Those ideas endured long after the war and they are made flesh every time a 21st century white cop kills a black American, when the Trump supporting militias take to the streets or Trump uses the birther mythology about Obama or his assertion that Kamala Harris could never be president.
For a brief historical moment after the Civil War the United States ruling class had an opportunity to crush these ideas and the social forces which represented them politically. It chose not to.
It was the slave states which started the Civil War which cost an estimated 750 000 lives when they seceded from the Union. Their pre-feudal system of agriculture exhausted the soil and required the constant acquisition of new land, so they insisted that the new administrative territories that the United States was acquiring as its capitalist economy expanded into the country’s interior should be open to the use of slave labour.
A step too far
Secession was a step too far for the northern industrial bourgeoisie and its representatives in the Republican Party. Its members ranged from radical abolitionists who wanted an immediate end to slavery to gradualists like Abraham Lincoln who thought the practice abhorrent but were not willing until half-way through the Civil War to take the firm measures needed to suppress it.
The military defeat of the Confederacy offered a chance to destroy the social basis of slavery and to completely dispossess the southern ruling class which had imposed it and a bloody civil war on American society.
A real transformation was possible through an alliance of the victorious northern government, freed slaves and their potential allies among small farmers and poor whites. The slave owners had been crushed militarily, economically and morally. They were in no position to offer a meaningful resistance to a programme of social transformation.

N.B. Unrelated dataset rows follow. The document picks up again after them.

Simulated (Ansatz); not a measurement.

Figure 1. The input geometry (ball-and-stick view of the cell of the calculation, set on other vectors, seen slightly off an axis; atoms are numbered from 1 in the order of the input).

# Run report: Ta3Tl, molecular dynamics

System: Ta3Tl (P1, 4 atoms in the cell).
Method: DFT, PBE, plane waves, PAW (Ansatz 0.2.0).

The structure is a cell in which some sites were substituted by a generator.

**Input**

From 1867 till the early 1870s the radical Republicans, Lincoln’s heirs, used the weight of the US army to institute the only properly democratic settlement the southern United States have ever known. Black men were given the vote, children were provided with formal education and some of the most aggressively racist laws were repealed. Some ex-slaves seized the land they’d worked on their whole lives in the expectation that the government would give them, in the slogan of the time, “forty acres and a mule”.
The northern bourgeoisie baulked at this radicalism and left its own revolution unfinished and ready to be undone.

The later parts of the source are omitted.